Experimentation Is the Real Skill in the Age of AI

Jan 03 2026|Written by Slimane Akalië|productivity, career


Joel Spolsky wrote in his Guerrilla Guide to Interviewing: "You’re going to see three types of people in your interviews. At one end of the scale, there are the unwashed masses, lacking even the most basic skills for this job. They are easy to ferret out and eliminate, often just by asking two or three quick questions. At the other extreme you’ve got your brilliant superstars who write lisp compilers for fun, in a weekend, in Assembler for the Nintendo DS. And in the middle, you have a large number of “maybes” who seem like they might just be able to contribute something. The trick is telling the difference between the superstars and the maybes, because the secret is that you don’t want to hire any of the maybes. Ever."


Even though people can and do change (for better or worse), most of the time, they don't, so Joel has truth in what he's saying.


It's fair to think: "I need to do X, we have John on the team, but John can't handle it reliably (he failed last time), I might just do it myself instead of wasting my time and energy going back and forth with him", and probably you need to fire John or not even hire him in the first place.


The mistake senior knowledge workers and managers tend to make these last years is to apply the same algorithm to AI assistants.

Our mind goes like this: "I need to do X, we have to access to AI, but AI can't handle it reliably (it failed last time), I might just do it myself instead of wasting time and tokens".


But with the fast improvements in AI models and tools, it takes deliberate effort to adjust your expectations and delegate tasks that older models/tools failed to tackle successfully to newer models/tools that MIGHT do a better job.

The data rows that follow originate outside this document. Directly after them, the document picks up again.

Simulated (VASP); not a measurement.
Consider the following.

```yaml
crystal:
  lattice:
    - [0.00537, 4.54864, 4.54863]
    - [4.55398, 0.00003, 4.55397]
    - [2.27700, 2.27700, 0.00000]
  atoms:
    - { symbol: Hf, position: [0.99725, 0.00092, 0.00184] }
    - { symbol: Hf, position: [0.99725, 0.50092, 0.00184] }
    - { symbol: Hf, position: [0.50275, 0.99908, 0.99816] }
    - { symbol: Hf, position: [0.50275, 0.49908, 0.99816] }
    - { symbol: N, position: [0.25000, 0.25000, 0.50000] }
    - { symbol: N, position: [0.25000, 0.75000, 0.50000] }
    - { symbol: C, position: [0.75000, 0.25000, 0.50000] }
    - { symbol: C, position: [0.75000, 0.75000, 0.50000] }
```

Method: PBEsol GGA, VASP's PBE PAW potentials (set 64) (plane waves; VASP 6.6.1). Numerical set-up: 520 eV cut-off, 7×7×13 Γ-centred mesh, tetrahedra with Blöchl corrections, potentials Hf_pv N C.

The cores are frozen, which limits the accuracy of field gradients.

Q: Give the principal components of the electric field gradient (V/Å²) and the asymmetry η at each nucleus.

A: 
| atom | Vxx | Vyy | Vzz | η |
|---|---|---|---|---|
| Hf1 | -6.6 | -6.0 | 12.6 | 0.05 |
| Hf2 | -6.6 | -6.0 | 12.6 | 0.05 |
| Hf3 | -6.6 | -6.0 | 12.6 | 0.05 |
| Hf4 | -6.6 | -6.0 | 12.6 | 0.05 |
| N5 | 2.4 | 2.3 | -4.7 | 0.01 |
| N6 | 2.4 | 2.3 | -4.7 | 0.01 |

Experimentation takes time, effort, and some money, but it pays off later. And always remember that innovation is not productive short term.

If you experiment intentionally and regularly, you might get scared seeing all the progress with your own eyes and think of switching careers to harder-to-automate occupations, or seize the opportunity to achieve more either in your current role or in a more advanced role (e.g. building one-man successful businesses from scratch with the help of AI).